National’s blitzkrieg

The government’s first hundred days are up and they’ve decided that this signals the start to a multi-pronged political offensive. They are now moving rapidly to make a slew of legislative and policy changes that were either not announced or mentioned only briefly before the election. The Herald has noticed too, writing: “the Key Government has lately turned to topics it did not want to say much about before the vote”.

Prison privatisation, slashing ACC, cuts in ministries’ funding, abandoning climate change policies, cutting funding for public transport, undermining New Zealand superannuation, weakening the RMA, removing the bioethics council, and politicising aid are things National didn’t want to talk about before it got elected because it knew they are unpopular. Now it has power it is moving quickly to put them in place.

National’s calculation is that if it can ram through a range of changes while it is still popular there won’t be time for a backlash and the opposition will be spread too thin to effectively counter. National is also counting on the notion that if it can these changes through early in its term they will have time to bed in and public opposition to them will dissipate.

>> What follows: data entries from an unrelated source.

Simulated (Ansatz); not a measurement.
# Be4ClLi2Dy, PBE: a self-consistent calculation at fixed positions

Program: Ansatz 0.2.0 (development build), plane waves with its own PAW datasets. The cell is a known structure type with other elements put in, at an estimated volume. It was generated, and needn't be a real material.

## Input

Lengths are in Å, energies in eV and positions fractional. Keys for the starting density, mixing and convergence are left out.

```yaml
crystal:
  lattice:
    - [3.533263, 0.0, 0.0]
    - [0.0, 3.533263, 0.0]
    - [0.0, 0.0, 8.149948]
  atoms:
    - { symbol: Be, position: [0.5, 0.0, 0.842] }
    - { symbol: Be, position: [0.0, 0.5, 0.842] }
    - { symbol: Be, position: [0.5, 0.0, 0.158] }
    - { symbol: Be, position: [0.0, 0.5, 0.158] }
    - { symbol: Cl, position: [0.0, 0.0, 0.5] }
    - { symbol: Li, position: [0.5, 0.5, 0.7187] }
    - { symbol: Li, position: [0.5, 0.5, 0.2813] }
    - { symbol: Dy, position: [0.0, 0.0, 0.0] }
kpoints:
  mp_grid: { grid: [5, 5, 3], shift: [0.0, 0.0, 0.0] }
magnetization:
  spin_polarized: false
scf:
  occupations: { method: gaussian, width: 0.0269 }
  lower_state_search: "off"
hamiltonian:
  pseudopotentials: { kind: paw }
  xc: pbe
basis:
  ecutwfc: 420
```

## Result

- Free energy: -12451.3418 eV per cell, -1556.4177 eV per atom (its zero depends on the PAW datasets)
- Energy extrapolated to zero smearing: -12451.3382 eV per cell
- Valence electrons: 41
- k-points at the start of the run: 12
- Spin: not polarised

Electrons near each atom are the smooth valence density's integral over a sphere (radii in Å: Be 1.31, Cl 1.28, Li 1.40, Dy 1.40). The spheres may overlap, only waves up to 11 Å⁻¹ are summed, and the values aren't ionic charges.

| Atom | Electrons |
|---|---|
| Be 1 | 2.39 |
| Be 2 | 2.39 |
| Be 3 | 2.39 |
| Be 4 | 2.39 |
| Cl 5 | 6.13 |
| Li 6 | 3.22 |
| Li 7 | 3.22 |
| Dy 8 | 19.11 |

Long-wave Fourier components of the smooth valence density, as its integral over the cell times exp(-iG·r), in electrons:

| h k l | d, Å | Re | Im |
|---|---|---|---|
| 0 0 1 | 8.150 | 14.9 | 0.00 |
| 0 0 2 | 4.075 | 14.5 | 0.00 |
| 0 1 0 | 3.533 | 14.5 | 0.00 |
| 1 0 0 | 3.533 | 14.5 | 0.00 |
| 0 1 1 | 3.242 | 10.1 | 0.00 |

It’s classic blitzkrieg, complete with distractions like cycleways and the re-institution of knighthoods that draw away the media’s attention. Meanwhile the deepest attacks slip under the radar, like the increasing politicisation of the public service (Nick Smith’s select committee hijacking, the sacking of Ross Wilson, the attack on Barry Mathews, gagging boards and CEOs, banned words).

What are the next targets? My picks are workers’ rights, the Electricity Commission, and the SOEs. Already, they’re setting up for an argument that the SOEs ‘need’ to be privatised, or at least part-privatised, by demanding higher dividends. Kate Wilkinson popped up the day before the Jobs Summit to remind business that even though it was off the agenda for the summit National was ready to take an axe to employment rights.

Before we even know what is happening National will have made sweeping changes across the board. At least, that’s what they’re hoping. The question is how we respond.